TRENTON — In private conversations, local fishermen all tell David Horner, a longtime Southwest Harbor lobsterman, the same thing: they’d be willing to fish fewer traps to get the whale advocates off their backs, but not if their sacrifices are going to be exploited by other fishermen.
If the state wants to cut the number of traps each fisherman can set to reduce the number of buoy lines in the water, and protect right whales from entanglements, Maine can’t keep letting new lobstermen into the fishery or allow people in other territories to fish here, Horner said.
“Behind the scenes, they all say exactly the same thing,” Horner, the chairman of the local lobster zone council, said at a state hearing on new right whale protection regulations. “Fishermen could accept (a trap cut), I think, but not if we are going to have more people coming in to fill the gap, especially those from outside.”
The Maine Department of Marine Resources kicked off a monthly series of public information sessions on the new whale rules Tuesday. More than 100 lobstermen from the local zone, which runs from Franklin to Frenchboro, turned out.
Carroll Staples, a third-generation Swans Island lobsterman, agreed with Horner, saying that any kind of concessions made by existing lobstermen to reduce the number of buoy lines in the water to protect whales will help only if the state actually caps the number of people in the fishery.
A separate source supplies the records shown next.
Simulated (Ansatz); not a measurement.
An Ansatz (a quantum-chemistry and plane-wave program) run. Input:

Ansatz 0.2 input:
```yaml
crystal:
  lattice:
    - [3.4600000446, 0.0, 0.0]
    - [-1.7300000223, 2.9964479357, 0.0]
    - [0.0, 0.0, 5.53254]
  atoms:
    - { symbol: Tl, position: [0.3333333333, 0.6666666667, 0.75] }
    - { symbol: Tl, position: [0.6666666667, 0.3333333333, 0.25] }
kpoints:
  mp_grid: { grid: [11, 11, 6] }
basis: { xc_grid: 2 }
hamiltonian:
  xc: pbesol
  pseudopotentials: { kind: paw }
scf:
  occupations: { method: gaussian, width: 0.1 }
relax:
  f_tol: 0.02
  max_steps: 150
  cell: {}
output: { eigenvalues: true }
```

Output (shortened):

“Don’t see how you can drop everybody in this room … and continue to print licenses,” Staples said. “You would have to at the same time cap the amount of tags we have so there is never another vertical line set. Or we’ll be right back here in 10 years with more vertical lines and split the pie up that much more.”
Many at Tuesday’s hearing remained resistant to the idea that the Maine lobster industry should have to give up anything at all to protect an endangered whale that few who have spent their lives working on the ocean have ever seen.
Signs protesting the federal mandate lined the road leading to the Trenton Elementary School, which hosted the meeting. “Save the whales, murder the fisherman,” read one pair. Another pair said: “Ship strikes kill whales, not Maine fisherman.”
The Department of Marine Resources has until September to come up with a way that it can cut the number of buoy lines in the Gulf of Maine by 50 percent. Federal regulators say that’s what it will take to reduce the risk of fatal entanglement enough for the species to survive.
Scientists estimate only 411 right whales remain. The species has been on the brink of extinction before, most recently in 1992, when its population bottomed out at 295. It rebounded to about 500 in 2010, but low calving rates, ship strikes and fishing line entanglements have again sent its numbers tumbling.
But many in Maine’s $485 million lobster fishery worry it is the lobsterman who will face extinction if federal officials insist on such a deep cut in buoy lines, forcing the state to choose which kind of lobsterman will survive – small inshore operators or high-volume lobstermen who fish in deeper waters.
To reduce the number of vertical lines that could entangle a whale, the industry must decide if it would rather fish fewer traps overall, which could hurt bigger operators that rely on volume to meet their bottom line, or put more traps on each buoy line, which smaller operators say is dangerous for them.
At a meeting this month, Department of Marine Resources Commissioner Patrick Keliher said he thought Maine would have to submit a statewide plan to the National Marine Fisheries Service for approval, a sticking point in a state where every region tends to embrace its own method of fishing.
But on Tuesday, Keliher said he would consider proposing a plan that would allow individual fishing zones to come up with their own plans so long as they achieved the same reduction of buoy lines as the state plan, even though a localized plan might be harder to enforce, especially for those who fish on the edge of zones.